Morning Report - Construction Spending falls

Vital Statistics:

Last Change Percent
S&P Futures  1950.2 -15.3 -0.78%
Eurostoxx Index 3192.3 -33.7 -1.04%
Oil (WTI) 92.28 1.1 1.23%
LIBOR 0.235 0.002 0.86%
US Dollar Index (DXY) 85.94 0.008 0.01%
10 Year Govt Bond Yield 2.42% -0.07%  
Current Coupon Ginnie Mae TBA 106.4 0.2
Current Coupon Fannie Mae TBA 105.7 0.3
BankRate 30 Year Fixed Rate Mortgage 4.12

Markets are lower this morning on Euro-area weakness. Bonds and MBS are rallying.

Mortgage Applications fell .2% last week, according to the MBA. Purchases were flat, while refis dropped .3%. Contract interest rates for the 30 year fixed rate mortgage fell from 4.39% to 4.33%.

Construction spending fell .8% month-over-month in August, and is up 5% year-over-year. Private resi was down .1%, while non-residential was down 1.2%.

The ADP Employment change is predicting 213k private sector jobs for this Friday's jobs report. The Street is at 210k.

The ISM Manufacturing Index fell from 59 to 56.5, while prices paid rose from 58 to 59.5.

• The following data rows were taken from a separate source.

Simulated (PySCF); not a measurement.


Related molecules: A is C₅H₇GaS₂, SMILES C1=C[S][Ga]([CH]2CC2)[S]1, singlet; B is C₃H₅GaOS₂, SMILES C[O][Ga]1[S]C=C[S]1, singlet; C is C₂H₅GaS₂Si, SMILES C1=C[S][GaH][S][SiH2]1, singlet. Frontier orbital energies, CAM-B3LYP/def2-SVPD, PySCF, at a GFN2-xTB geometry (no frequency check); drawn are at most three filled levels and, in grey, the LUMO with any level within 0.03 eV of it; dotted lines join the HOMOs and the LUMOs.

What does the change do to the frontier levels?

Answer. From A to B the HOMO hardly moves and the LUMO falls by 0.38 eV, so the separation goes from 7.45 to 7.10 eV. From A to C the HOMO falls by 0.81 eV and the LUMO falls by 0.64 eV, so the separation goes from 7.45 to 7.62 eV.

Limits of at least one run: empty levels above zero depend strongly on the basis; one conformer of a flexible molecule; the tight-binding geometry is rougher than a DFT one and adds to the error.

Fannie Mae investors lost a court ruling that threw out two lawsuits regarding Fannie's profits, which go 100% to the government. The stock is down a buck (or about 38%) on the open. It traded as low as 97 cents pre-open. The stock is more or less a litigation lottery ticket, and this Administration is bound and determined to see to it that shareholders are wiped out.

The CFPB slapped down Flagstar in its first servicing enforcement. They were fined $27.5 million and given a tongue-lashing by Cordray. Their sin was was failure to devote sufficient resources to administering loss mitigation programs for distressed borrowers. Note that if Republicans take the Senate, one of the first orders of business will be to introduce legislation to tame the CFPB.

Epic "fat finger" trade on the TSE last night - $617 billion worth of orders were voided after a data error caused someone tried to trade 57% of the float in Toyota.

The Fed is worried about leveraged loans. Excessively low interest rates have the unintended consequence of encouraging investors to reach for risk in order to hit return targets. I have been saying for some time that the stock market is assigning a 100% probability that the Fed can start hiking rates without someone blowing up.